Thursday, March 12, 2009

PyPy talk at OpenBossa 09

Yesterday i gave my PyPy status/mobile perspectives at OpenBossa, Nokia's developer conference for embedded platforms in Brazil. Found it a bit of a tough task to do that in 50 minutes. I had some 50, later more developers attending the talk and was happy with the questions and the feedback. Guess it's a good sign if the number of people grows during a talk :) It was the first time i tried to work more with pictures and actually used some devianart photos from Marikaz to mark section transitions. I summarize/highlight some key points here in the post.

After intro and 2.5 compatibility status, i talked about our measurements of PyPy's Python on Nokia's N810 internet tablet. The best bit is that for almost all Python data structures PyPy has smaller memory representations than CPython. Particularly good are class instances which often score at 50% of CPython's sizes. Startup time is also often better and can be improved. On the bad side, PyPy's quite large base interpreter size and its bytecode execution is often worse. In the talk i also outline ideas for "perfect PYC files" for minimizing module import times and maximizing sharing across interpreter processes. I also briefly discussed the PyPy situation with extension modules and regarding C++ libs. Most of these ideas arose from sprint discussions last year. In the morning i also had some good talk with Stefan Seefeld about Boost Python and the new QT4 bindings. Maybe to use Boost Python is also a good opportunity - but PyPy does not currently have a C-level or C++ level API.

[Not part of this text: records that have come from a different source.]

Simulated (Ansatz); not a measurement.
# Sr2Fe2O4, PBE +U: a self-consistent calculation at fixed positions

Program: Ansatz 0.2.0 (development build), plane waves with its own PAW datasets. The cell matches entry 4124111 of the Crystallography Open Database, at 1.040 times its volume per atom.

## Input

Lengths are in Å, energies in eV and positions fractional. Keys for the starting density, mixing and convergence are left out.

In subsequent lunch discussions people agreed that PyPy has three main interesting areas currently:

  • the Python Just-In-Time Compiler
  • a virtualized, sandboxed Python interpreter
  • an efficient Python interpreter for small devices

I think our upcoming 1.1 release will be a good point in time for many people to look some more into PyPy. I hope we are crossing the chasm soon. It's been a while since the project started :) Getting some more sponsoring to sustain and increase our current efforts probably wouldn't hurt.

Now i am off to spend my last day in Recife / Brazil, fly back to Germany in the evening and then spend time on preparing for Pycon 2009. And I guess i am going to enjoy some naturally cold air - at least my two jogging sessions at Brazillian beaches, at a sustained 30 degrees celsius, were tough. I guess i shouldn't complain, though :)

Was great meeting all the brazillian guys and the few women - just had breakfeast with Kate Alhola, kernel hacker and working on the new "Freemantle" graphical platform. Many thanks go to Marcio Marcedo and the Python team at INDT who invited me here. Hope to come again next year and eventually talk more about the Zone VM :)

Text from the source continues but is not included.